The zombies in the aforementioned three movies are often slow. They drag their feet. They give the occasional grunt or moan. The horror and the fear come when the zombies are in a large group or when the zombies pursue unfazed despite bullet shots to the head.
However, I would like to highlight how extra terrifying the zombies in Train To Busan are. There is an unrelenting energy that they exude in their pursuits. Warm Bodies and Shaun of the Dead compare zombies to humans and conclude with how we are not so different from the undead. On the other hand, there is something wholly uncanny about the zombie movements in this movie. Even after falling from building into solid asphalt or having their limbs twisted and broken, the zombies pursue their prey determined. They do not have a sense of pain nor do they think about the consequences of endangering themselves. All they care about is sinking their teeth into flesh.

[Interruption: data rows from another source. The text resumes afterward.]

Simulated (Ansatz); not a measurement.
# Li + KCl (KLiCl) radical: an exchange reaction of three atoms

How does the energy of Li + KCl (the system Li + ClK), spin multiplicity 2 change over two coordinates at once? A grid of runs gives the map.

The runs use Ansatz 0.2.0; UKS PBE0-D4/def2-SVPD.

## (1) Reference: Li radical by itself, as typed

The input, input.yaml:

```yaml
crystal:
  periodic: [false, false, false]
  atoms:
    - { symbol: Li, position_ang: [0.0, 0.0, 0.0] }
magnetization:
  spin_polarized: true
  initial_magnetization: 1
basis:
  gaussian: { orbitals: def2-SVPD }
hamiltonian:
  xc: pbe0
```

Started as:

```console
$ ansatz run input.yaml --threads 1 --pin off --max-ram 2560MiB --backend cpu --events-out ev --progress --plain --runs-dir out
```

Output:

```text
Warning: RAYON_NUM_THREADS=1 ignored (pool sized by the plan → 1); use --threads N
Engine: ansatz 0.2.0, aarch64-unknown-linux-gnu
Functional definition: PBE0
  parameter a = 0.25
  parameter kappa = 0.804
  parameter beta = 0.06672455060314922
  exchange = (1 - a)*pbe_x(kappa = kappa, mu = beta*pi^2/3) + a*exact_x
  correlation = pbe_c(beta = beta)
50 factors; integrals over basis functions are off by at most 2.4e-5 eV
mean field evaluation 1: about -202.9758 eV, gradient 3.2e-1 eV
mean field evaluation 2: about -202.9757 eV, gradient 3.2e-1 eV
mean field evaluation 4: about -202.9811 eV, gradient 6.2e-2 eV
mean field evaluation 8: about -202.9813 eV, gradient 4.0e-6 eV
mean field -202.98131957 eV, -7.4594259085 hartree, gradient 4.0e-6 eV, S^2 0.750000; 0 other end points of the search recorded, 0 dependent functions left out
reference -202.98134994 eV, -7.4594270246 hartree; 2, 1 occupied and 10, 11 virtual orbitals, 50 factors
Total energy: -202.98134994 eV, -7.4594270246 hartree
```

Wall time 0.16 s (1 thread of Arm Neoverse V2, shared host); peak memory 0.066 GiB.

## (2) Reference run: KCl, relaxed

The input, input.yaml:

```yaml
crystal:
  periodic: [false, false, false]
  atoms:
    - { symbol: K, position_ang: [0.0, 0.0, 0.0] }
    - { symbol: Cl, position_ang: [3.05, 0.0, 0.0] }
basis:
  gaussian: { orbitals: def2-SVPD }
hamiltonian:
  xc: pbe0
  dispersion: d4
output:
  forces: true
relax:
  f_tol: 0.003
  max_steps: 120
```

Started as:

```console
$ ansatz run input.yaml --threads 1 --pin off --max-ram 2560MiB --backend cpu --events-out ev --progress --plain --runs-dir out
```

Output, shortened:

The characters themselves are not anything new. They are all archetypes that are commonly found in literature and film (i.e. the detached father, the ruthless business man, the innocent child). However, what I found was different in Train To Busan, was that the movie took the time to create some kind of narrative for each character individually. In this way, I grew to care about them on various levels.
The actors and actresses did an amazing job in the portrayal of their characters. Gong Yoo demonstrated emotional change and depth to Seok-woo's seemingly uncaring and selfish appearance. Su-an, Seok-woo's daughter, played by Kim Su-an, was also terrific. She effortlessly balanced innocence and maturity in her character by displaying a convincing array of emotions.
The camerawork and the angles along with the director's lighting choices created a terrifying atmosphere. One of my favorite scenes was in the opening where everyone boards the train and the zombies first appear. This scene is shot from the perspective of Su-an which was an interesting artistic choice. From this point of view, the introduction of the zombies is subtle but impactful because, let's face it, who would believe a child if they said they saw a zombie?
The contrast of light and dark raises the tension especially with the knowledge that zombies move by sight: whatever their eyes lie upon, they will try to eat.
Train To Busan balances horror and thriller with a contemplative approach. The film critiques the government and its censoring of media and the truth. It also criticizes the selfishness of society. It condemns the businessman who pulls his weight around to get what he wants regardless of other peoples' safety.
This movie shows good examples of both the best and worst of humanity. While it asks the question, "Who can you save?", it also asks the deeper and more sinister question, "Who do you save?". In other words, who is worth turning back and heading into a mob of zombies for? Who is worth dying for? And who deserves to live?
The film holds up a mirror to human nature and the tendency we, as human beings, have to gravitate towards the impulse to save our own skins first. Selfishness is an innate trait that humans have. It is a survival tactic: the fight or flight mode. We yearn to survive. We claw our way up just so we can take another breath; even if that next one is our last and even if we have to step on the bodies of others to breathe it.
The film does not end bleakly. A child sings a song. The sun rises and there is hope. With hope comes the potential to change. Humans have the ability to choose. Ultimately, it is our choice, our decision to change for the better, which makes us different from the zombies.